At a time of renewed debate over guns in
America, what does the Second Amendment mean? This book
looks at history to provide some surprising, illuminating
answers.
The Amendment was written to calm public
fear that the new national government would crush the state
militias made up of all (white) adult men—who were required
to own a gun to serve. Waldman recounts the raucous public
debate that has surrounded the amendment from its inception
to the present. As the country spread to the Western
frontier, violence spread too. But through it all, gun
control was abundant. In the 20th century, with Prohibition
and gangsterism, the first federal control laws were passed.
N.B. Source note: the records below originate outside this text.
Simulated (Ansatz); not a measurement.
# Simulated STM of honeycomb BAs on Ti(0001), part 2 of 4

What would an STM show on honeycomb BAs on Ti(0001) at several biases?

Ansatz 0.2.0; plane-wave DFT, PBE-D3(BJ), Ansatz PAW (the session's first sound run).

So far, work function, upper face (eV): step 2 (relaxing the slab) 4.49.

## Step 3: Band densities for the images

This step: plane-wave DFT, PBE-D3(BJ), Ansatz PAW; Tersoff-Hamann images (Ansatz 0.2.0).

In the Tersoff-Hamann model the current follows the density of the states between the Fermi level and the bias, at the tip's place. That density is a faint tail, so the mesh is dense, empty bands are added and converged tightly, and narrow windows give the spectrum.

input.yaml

In all four separate times the Supreme Court ruled against a
constitutional right to own a gun.
The present debate
picked up in the 1970s—part of a backlash to the liberal
1960s and a resurgence of libertarianism. A newly
radicalized NRA entered the campaign to oppose gun control
and elevate the status of an obscure constitutional
provision. In 2008, in a case that reached the Court after a
focused drive by conservative lawyers, the US Supreme Court
ruled for the first time that the Constitution protects an
individual right to gun ownership. Famous for his theory of
“originalism,” Justice Antonin Scalia twisted it in this
instance to base his argument on contemporary
conditions.
In The Second Amendment: A
Biography, Michael Waldman shows that our view of the
amendment is set, at each stage, not by a pristine
constitutional text, but by the push and pull, the rough and
tumble of political advocacy and public agitation.